When you’re taking thousands – or even hundreds of thousands – of pounds of equipment and passengers up into the air, you want to lighten the load in any way you can to save fuel. Virgin Atlantic commissioned British design firm MAP to come up with a new design for their in-flight meal trays. The reason for the redesign was twofold: to reduce the flight weight of the plane and to make the in-flight dining experience more like table service at a fancy restaurant on the ground.

MAP designers took some flights with Virgin Atlantic crews to see firsthand how flight attendants transport and serve meals on moving planes. They listened to flight crews and observed the serving process, then used the information to design and complete a $168 million redesign of the entire in-flight meal experience.

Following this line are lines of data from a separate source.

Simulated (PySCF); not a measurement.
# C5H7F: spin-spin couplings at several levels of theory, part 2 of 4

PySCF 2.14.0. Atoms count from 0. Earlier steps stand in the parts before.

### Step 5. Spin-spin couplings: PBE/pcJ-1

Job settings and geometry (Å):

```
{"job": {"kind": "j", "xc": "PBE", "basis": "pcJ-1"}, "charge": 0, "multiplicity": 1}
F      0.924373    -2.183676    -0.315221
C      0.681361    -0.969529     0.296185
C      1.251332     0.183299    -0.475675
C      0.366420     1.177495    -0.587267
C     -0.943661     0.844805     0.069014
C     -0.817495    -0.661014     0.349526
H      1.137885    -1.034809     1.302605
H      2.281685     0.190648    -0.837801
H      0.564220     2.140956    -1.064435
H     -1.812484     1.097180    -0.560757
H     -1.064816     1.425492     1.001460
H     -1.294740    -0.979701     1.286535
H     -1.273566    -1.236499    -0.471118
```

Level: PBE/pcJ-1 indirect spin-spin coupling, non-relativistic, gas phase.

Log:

The airline’s meal trays have been reduced in size to take up approximately 25 percent less space on a flight. After the designers noticed that food was slipping around in the trays and becoming smooshed and scrambled, they added non-slip pads to keep every morsel in place. Each meal tray has a lip on it that hooks over the following tray so that when one tray is pulled out the next comes up to the edge of the cart. This way, the attendants don’t have to bend over and reach into the cart to retrieve the next meal.

Coffee and tea carafes were redesigned to be lifted from above, contributing to a greater efficiency of movement. The lids were also redesigned with molded text indicating what each one contains, preventing flight attendants from using unreliable methods like writing on the carafes with Sharpies.

The first-class meal service redesign was a little more involved; the designers created two-level serving trays which can snap together in a matter of seconds. The two-level tray lets the flight attendants serve a sandwich and a piece of cake at the same time, eliminating the need for an extra trip. Overall, the meal service redesign reduces the weight of each flight by approximately 291 pounds. That may not sound like much, but when you fly as much as Virgin Atlantic does, the weight savings add up to millions of dollars every year.